Jeff Bezos: Transforming Retail into a Loss-Leader

Jeff Bezos
Jeff Bezos

Best known as the founding father of Internet behemoth Amazon, Jeff Bezos is more than a one-multi-global-success-trick pony. A divisive figure – mainly due to reports of staff mistreatment and claims he has destabilised the publishing industry leaving booksellers, writers, and other retailers struggling more than ever – he is without doubt a disruptor.

The online giant now sells practically anything one might think of – new and used electronics equipment, beauty products, fashion, sports gear, cars – and plenty you might not, such as nappies and cat food. It has also branched out into TV and film production and fresh groceries and now, Mr Bezos wants to win an Oscar too.

He doesn’t appear to be a man who balks at a challenge. Having set up space company Blue Origin, Mr Bezos declared its number one opponent as “gravity” and envisions people living and working in space. He also bought the Washington Post in 2013, a time when print journalism had ceased to be the money-spinning, opinion-forming medium it once was.
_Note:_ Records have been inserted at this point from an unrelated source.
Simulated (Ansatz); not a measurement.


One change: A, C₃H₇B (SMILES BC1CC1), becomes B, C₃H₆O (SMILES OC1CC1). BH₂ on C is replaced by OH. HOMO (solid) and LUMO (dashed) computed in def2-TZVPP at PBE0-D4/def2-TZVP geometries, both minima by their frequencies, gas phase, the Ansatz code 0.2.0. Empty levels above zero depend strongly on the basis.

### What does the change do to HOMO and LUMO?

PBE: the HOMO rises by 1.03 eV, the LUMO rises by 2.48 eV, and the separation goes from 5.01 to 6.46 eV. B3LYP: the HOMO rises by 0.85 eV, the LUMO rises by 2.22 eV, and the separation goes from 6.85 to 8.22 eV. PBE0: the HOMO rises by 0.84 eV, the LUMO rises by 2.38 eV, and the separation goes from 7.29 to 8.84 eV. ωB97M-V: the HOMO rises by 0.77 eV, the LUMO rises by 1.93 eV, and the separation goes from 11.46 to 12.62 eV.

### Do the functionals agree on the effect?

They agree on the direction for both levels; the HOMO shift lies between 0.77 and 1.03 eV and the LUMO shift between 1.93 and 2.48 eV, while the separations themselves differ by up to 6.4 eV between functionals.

Mr Bezos apparently formulated a business plan for Amazon during a drive from New York to Seattle in 1994. His vision was for it to become the most customer-centric company on the planet.

Having thrown his spanner into the works of the publishing industry, he then set about redefining – or for some people removing – one of the fundamental appeals of the book via the Kindle, a digital e-reader which could potentially do away with physical books altogether. In a clear sign that books made from dead trees are not quite done yet, Amazon recently opened its first brick and mortar bookstore in Seattle. The company also unveiled plans for additional retail locations in California and New York.

It’s not just his products which disrupt. Mr Bezos’ approach to business is not the most orthodox – yet he continues to be popular with investors. He is quoted as saying of Amazon: “We are going to be unprofitable for a long time. And that is our strategy.”

Still, it is a strategy that has apparently amassed him a fortune of around £40 billion. Meanwhile, he pays himself a modest salary of £57,000 per annum.

But who said disruptive had to mean for the common good? Reports say Mr Bezos was initially attracted to online retail by the fact that in the US businesses don’t have to charge sales tax in states where they lack a physical presence. Europe had a similar loophole which has now been closed. Despite the vast amounts of money sloshing around, Amazon paid all of £11.9million in UK taxes last year on sales of £5.6billion. Retail sales to UK customers are recorded in Luxembourg.

Mr Bezos clearly thrives on power and being in control. Rather than use existing software, for example, he has his companies design their own. This led to Amazon Web Services (a massive financial success) and Arc, which the Washington Post now uses. He’s a notorious micromanager and his flagship business has been described as “a soulless, dystopian workplace where no fun is had and no laughter heard,” something he has denied. In 2014, Mr Bezos was declared the World’s Worst Boss by the International Trade Union Confederation.

For those who are alarmed by reports of employee mistreatment at Amazon, there may be worse to come. Two years ago, Mr Bezos announced plans to develop drones that can take over from humans to deliver packages and perform other tasks. Under Mr Bezos’ vision, many of us may have to move to space just in order to get a job.